R internal handling of sparse matrices

Question:

I have been comparing the performance of several PCA implementations from both Python and R, and noticed an interesting behavior:
While it seems impossible to compute the PCA of a sparse matrix in Python (the only approach would be scikit-learn’s TruncatedSVD, yet it does not support the mean-centering required to be equivalent to a covariance solution for PCA.
Their argumentation is, that it would destroy the sparsity property of the matrix. Other implementations like Facebook’s PCA algorithm or the PCA/randomPCA method in scikit learn do not support sparse matrices for similar reasons.

While all of that makes sense to me, several R packages, like irlba, rsvd, etc., are able to handle sparse matrices (e.g. generated with rsparsematrix), and even allow for specific center=True arguments.

My question is, how R handles this internally, as it seems to be vastly more efficient than the comparable Python implementation.
Does R still maintain the sparsity by doing Absolute Scaling instead (which would theoretically falsify the results, but at least maintain sparsity)?
Or is there any way in which the mean can be stored explicitly for the zero values, and is only stored once (instead of for every value separately)?

To get put off hold:
How does R internally store matrices with mean-centering without exploding RAM usage.
Hope that is concise enough….

Asked By: dennlinger

||

Answers:

The key here is that the underlying implementation for the partial SVD (restarted Lanczos bidiagonalization C code) doesn’t store the matrix. You instead record the result of the linear operation from the matrix
applied to a small set of vectors obtained from the previous iteration.

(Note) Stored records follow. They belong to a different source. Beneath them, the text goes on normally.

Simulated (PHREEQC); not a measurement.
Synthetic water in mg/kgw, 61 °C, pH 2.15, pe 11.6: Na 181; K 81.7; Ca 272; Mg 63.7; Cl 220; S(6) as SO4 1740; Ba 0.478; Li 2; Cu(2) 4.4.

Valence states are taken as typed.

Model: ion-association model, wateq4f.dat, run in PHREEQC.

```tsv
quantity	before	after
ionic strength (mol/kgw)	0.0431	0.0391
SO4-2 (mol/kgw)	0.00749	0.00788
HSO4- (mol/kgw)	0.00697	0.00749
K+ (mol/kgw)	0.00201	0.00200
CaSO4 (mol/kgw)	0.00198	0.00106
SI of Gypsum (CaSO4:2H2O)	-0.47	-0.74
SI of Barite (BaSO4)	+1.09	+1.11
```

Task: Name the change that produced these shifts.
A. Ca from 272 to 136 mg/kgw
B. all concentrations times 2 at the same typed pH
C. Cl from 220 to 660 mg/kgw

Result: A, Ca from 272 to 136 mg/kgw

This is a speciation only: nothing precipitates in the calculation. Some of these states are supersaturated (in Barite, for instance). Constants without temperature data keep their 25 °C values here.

Rather than explaining the concrete method used in the c code, which is quite advanced (see paper for description),I will explain it with a much simpler algorithm that captures the key idea in terms of how to preserve the efficiency from sparsity: the power method (or the subspace iteration method for its generalization to multiple eigenvalues). The algorithm returns the largest eigenvalue of a matrix A by iteratively applying a linear operator, then normalizing (or orthogonalizing a small set of vectors, in the case of subspace iteration)

What you do at every iteration is

v=A*v
v=v/norm(v)

The matrix multiplication step is the crucial one, so let’s see what happens when we try the same thing with a centered A. The matrix formula for centered A (with center as the vector with the mean column values and ones as the vector of ones) is:

A_center=A-ones*transpose(center)

So if we apply the iterative algorithm to this new matrix we would get

v=A*v-dotproduct(center,v)*ones

Since A was sparse we can use the sparse matrix-vector product on (A,v) and -dotproduct(center,v)*ones just entails subtracting the dot product of center and v from the resulting vector which is linear on the dimension of A.

Answered By: Juan Carlos Ramirez